Occupy the Caucuses Meets to Plan A Week of Protests
DES MOINES, Iowa - An offshoot of the Occupy Wall Street movement met Tuesday evening to organize and plan protests in Iowa's capitol during the week leading up to the state's caucuses next Tuesday.
About 200 people involved in the Occupy the Caucuses movement met in East Des Moines and split up into groups by the GOP candidates they want to "occupy" this week. Protestors have said they will also camp out outside President Obama's headquarters.
At the beginning of the session, protesters aired grievances that they wanted to raise at the candidates' headquarters this week, and then attendees split into groups by candidate. The issues included ending the war in Afghanistan, campaign finance reform and higher education and health care costs, amongst other hot topics.

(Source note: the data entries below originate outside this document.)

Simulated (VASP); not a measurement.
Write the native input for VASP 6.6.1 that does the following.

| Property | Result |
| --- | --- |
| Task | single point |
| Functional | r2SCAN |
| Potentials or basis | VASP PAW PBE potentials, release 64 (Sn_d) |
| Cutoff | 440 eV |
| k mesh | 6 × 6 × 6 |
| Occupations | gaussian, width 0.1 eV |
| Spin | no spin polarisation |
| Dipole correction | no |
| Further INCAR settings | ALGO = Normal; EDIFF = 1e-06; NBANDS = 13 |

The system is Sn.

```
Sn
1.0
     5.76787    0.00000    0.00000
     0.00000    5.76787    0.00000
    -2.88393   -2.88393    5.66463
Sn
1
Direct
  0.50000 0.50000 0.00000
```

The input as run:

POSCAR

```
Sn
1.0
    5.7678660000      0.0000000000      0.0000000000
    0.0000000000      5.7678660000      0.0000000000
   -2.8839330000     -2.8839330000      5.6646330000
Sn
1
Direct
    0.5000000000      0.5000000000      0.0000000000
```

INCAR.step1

David Goodner is one of the organizers of the event, and he said protestors will go to the candidate they have "the most beef with." Protestors will return to their temporary headquarters in East Des Moines every morning at 10 a.m. this week before they head out to sit outside the offices. Goodner explained it's not just candidates' office that will be targeted.
"It could be blockading the doors at Wells Fargo to try to shut down the largest mortgage lender in the country who has their headquarters in Des Moines, Iowa," Goodner said. "It's really up the people in this room to decide what form their protest will take, but those are … some of the tactics that are on the table."
In what should be relief to caucus-goers here, Occupy the Caucuses has pledged to be non-violent and not to disrupt the actual caucuses that are one week away. At the end of the event, which drew young and old and was titled the People's Caucus, the crowd made a verbal pledge to stay nonviolent, although Goodner added they may target campaign parties in Des Moines on caucus night.
"We're not going to interfere or interrupt the caucuses because our targets are Wall Street, big corporations, and the politicians that carry the water for them - not every day voters," Goodner said.
"The biggest group that got a crowd to protest a candidate was actually President Obama. Goodner said a lot of the people there have "some serious issues with the Democratic party and President Obama."
Despite the call not to disrupt the caucus process, several people spoke about how they were planning on attending next week's caucus and just changing registration to Republican once they got there, a simple part of the caucus.
Shawn Head chose Mitt Romney's group and will be protesting outside of his headquarters this week. Head said he picked Romney because he sees the former Massachusetts governor as a "frontrunner" and because "he seems to take the most money from Wall Street."
Many of the protestors said they were willing to be arrested in order to stay camped out outside the candidates' headquarters this week.
Several of the attendees said they would change over registration to Republican so they can also caucus next week. All of them said that they wanted to make sure their grievances and issues were represented, but Head acknowledged there might be others that get more worked up at the caucuses.
"There are definitely people in our neighborhood that are more outspoken and have been affected by some policies, especially from the Republican side, so I think that there could be people that are very outspoken," Head said.
Organizers said most attendees were from Iowa and the Midwest, but Sean Glenn, a 20-year-old from Simbury, Conn. was in town for Christmas and decided to protest. She will be camped out outside Michele Bachmann's office in Urbandale.
"I chose Bachmann because I don't like how she represents women," Glenn said. "I don't like her being out here representing me and what I need."